Tiered Brainstorming

  • To simplify thinking capture the high level, then drill down to the detail later

Ability for people to speak

  • To give everyone a voice
  • To gain the benefit of different perspectives, experiences and opinion

Have a strategy for involving everyone

  • To help the less confident / comfortable speakers
  • To pull on known expertise to start and then generate discussion as a group — get the SMEs to take over (“can you talk us though this bit”)

Respond to ideas

  • To show that views are heard and to encourage more involvement
Wooden wall with lots of different old tools hanging from it.
Photo by Lachlan Donald on Unsplash

The Right Tools

Keep it simple

  • To avoid unforeseen complications

Prepare and practice

  • To reduce the chance of things going wrong
  • To pre-empt and plan for what could go wrong

Acknowledge disruption

  • To allow people to understand what’s going on…they might be able to help or will appreciate the extra break!

Two screens so you can stay connected

  • To allow the facilitator to present and read the room

Make sure people have their cameras on

  • To enable the facilitator to read the room
  • To help the workshop feel as close to ‘face to face’ as virtual allows

Have a ‘Car Park’

  • A place to ‘park’ ideas, actions, notes, thoughts for after the workshop

Have a backup plan

  • To be ready for ‘what could go wrong’

Where does that leave us?

We now know that remote workshops can work, and with the right planning, structure, contribution and tools, they can be just as effective as face to face.

Like any type of facilitation, it’s an art as much as anything else. And as with any art, it’s something you have to practice, and it will never be perfect. Now is the time to put the practice in and make improvements.

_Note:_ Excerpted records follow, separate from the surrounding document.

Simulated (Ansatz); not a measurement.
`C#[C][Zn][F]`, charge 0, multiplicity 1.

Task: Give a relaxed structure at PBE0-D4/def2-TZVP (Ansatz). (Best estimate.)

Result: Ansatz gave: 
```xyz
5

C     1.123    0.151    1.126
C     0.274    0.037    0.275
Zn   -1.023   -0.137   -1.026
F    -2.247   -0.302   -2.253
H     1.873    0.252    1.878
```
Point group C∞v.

If we do that well, the ability to run effective remote workshops can be turned into a competitive advantage. Adding flexibility to our teams and our business and allowing us to quickly adapt to changes in the future.

The Future

Now we know we can do it, we can embrace this new way of working completely. The question to ask ourselves is, even if we could do workshops face to face again, do we want to? Running remote workshops effectively is so much more efficient and is much less disruptive to people’s lives. The benefits seem to outweigh what we lose in face to face communication.

So, take the plunge, make remote workshops part of your future…. and share your experiences.